This is important in planning complex wells, especially horizontal or high-angle sections, as it reduces the loss of drilling fluids through fractures and ensures that the rate of hydrocarbon production does not damage a weak reservoir.

Calculating the horizontal stress required to close a fracture normally involves two steps. After drilling to a predetermined depth, the borehole is protected by a metal casing. A well integrity (extended leak-off) test is then conducted on the unprotected section of the borehole, just below the casing.

Once this has been done, the first step is to increase the drilling fluid pressure until the borehole wall starts to fracture. Pumping continues until the fracture extends into the undisturbed formation beyond the wall, at which point pumping is stopped to allow the fracture to close. The second step involves using a pressure-versus-time graph to estimate the minimum horizontal stress required to close the fracture, which marks a safety threshold.

Statoil has added a third step, resulting in a more accurate measurement. The pressure is released by allowing the fluids to flow back up to the surface, ensuring that the fracture is closed. This means that the next borehole interval can be drilled safely. This is repeated at each casing shoe as the borehole deepens.

HPHT BOREHOLE STABILITY

Since most HPHT fields have vertical or sub-vertical wells, research into horizontal stress in HPHT boreholes is scarce. However, Statoil has several HPHT fields with horizontal wells, such as the gas-condensate Kristin field. Drilling development wells is complicated by the limited range of mud weights and the rapid reduction in reservoir pressure during production, which means more wells cannot be drilled when the reservoir has been significantly
depleted.

Statoil has been studying the rock mechanics of HPHT shale intervals to improve well planning and design. For instance, a better understanding of the mud-weight window could explain how a well is affected by its inclination relative to the sediment bedding and laminae, which can act as planes of weakness.

“Rock mechanics experts have shown that mud circulation losses are related to thermal stress changes.”

The Norwegian Geotechnical Institute has provided geological, petrophysical and rock mechanical characterisation studies of shale cores cut from the reservoir to develop numerical models of the shale’s stability.

The petroleum research division at the Norwegian Institute of Technology verified the models using hollow cylinder tests representing boreholes.

After altering the angle of the cylinders relative to the bedding, it was shown that shale strength, and therefore borehole stability, is reduced when wells are drilled parallel or sub-parallel to it.

Another concern is the underbalanced drilling of shale intervals after reservoir depletion when the shale pore pressure is higher than that of the drilling mud. It was found that the low permeability of the shales (0.1nD perpendicular to the laminations) means metre-thick intervals retain high pore pressures, even when sandwiched between heavily depleted and lower pressure reservoir sandstones.
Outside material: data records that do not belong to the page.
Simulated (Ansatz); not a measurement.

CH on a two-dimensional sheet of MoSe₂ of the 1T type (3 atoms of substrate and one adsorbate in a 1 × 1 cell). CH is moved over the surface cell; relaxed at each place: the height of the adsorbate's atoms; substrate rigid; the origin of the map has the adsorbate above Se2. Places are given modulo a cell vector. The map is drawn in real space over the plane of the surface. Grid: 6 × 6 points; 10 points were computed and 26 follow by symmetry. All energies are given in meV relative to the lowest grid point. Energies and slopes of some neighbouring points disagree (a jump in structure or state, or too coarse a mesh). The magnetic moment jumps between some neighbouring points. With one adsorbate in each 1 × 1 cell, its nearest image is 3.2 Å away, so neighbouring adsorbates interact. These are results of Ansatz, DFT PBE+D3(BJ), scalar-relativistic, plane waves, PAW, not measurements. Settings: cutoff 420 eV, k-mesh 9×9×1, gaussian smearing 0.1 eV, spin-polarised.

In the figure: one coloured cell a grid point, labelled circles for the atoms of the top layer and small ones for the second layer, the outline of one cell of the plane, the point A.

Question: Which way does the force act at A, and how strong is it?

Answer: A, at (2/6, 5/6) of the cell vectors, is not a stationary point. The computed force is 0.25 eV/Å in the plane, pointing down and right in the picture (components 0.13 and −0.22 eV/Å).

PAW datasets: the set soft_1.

The tests showed that an underbalance of 37MPa is possible before shale failure or collapse in a borehole perpendicular to the bedding. This bodes well for underbalanced shale drilling where the mechanical properties and stresses of the shale intervals are known.

DRILLING COOLED FORMATIONS

Rock mechanics specialists have shown that wells drilled too close to water injectors in mature oil fields can lead to severe mud losses. It is standard practice to inject cold seawater into oil reservoirs to maintain pressure and push oil towards production wells. However, injection cools the surrounding rocks, altering the natural stresses and causing a vertical fracture determined by the stress field.

Such thermally induced fractures may extend for hundreds of metres depending on time, water injection rate, thickness of the reservoir formation and ratio of the water’s heat capacity to the sedimentary rock. The estimated size of a cooled zone is based on a cylindrical model; however, the fracture actually makes it ellipsoidal.

Being the first company to analyse this phenomenon, Statoil’s drilling engineers are in a better position to locate new wells beyond the influence of cooling zones. In Statoil’s Statfjord and Veslefrikk fields, several wells drilled near water injectors suffered such severe mud losses that they had to be plugged and sidetracked.

Although research is still ongoing, rock mechanics experts have shown that mud circulation losses are related to thermal stress changes because the wells have been drilled through formations cooled by nearby water injectors. This also induces fractures through which the mud losses occur. A fracture starts at the wellbore and adopts a similar orientation to that induced by the injector.

“TTD&C for sub-sea wells could save $6m to $10m per operation.”

IMPROVING SUB-SEA RECOVERY

Through tubing drilling and completion (TTD&C) is a cost-effective technology for increasing tail production. It also shows promise for improving oil recovery from sub-sea fields. TTD&C technology allows offshoot wells (sidetracks) to be drilled out sideways by cutting through the production liner and sometimes through production casing.

As the sidetracks are performed below the production packer with the drill pipe conducted through the tubing, neither the tubing nor the Christmas tree has to be removed. Such wells are useful for accessing pockets of isolated oil and gas in mature fields.

It is also possible to minimise borehole lengths and avoid problems in overlying formations by sidetracking in reservoir intervals. Using a small, conventional drill pipe, Statoil has reduced the cost per operation to around $4m, including completion and perforation, saving $1.5–3m compared with conventional sidetracking.

Recent technical advances also show that open (uncased) holes might be extended to 2,000m using present methods and that multilaterals can be economically installed, making simultaneous production from a parent well and its sidetrack possible. The next challenge is to extend the technology to improve oil recovery from Statoil’s sub-sea developments.

A project is now underway to facilitate implementation at the
Norne field with the Gullfaks satellites and the Snorre, Statfjord and Heidrun licences possibly following suit. With an estimated saving per operation of around $6–10m, the benefit of TTD&C for sub-sea wells promises to be even greater than those for platform-based drilling.

These areas of research all promise increased yields and reductions in production costs. The aim is to find ever more efficient methods for all aspects of the drilling process so that as the reservoirs become emptier they can still be safely and successfully drilled.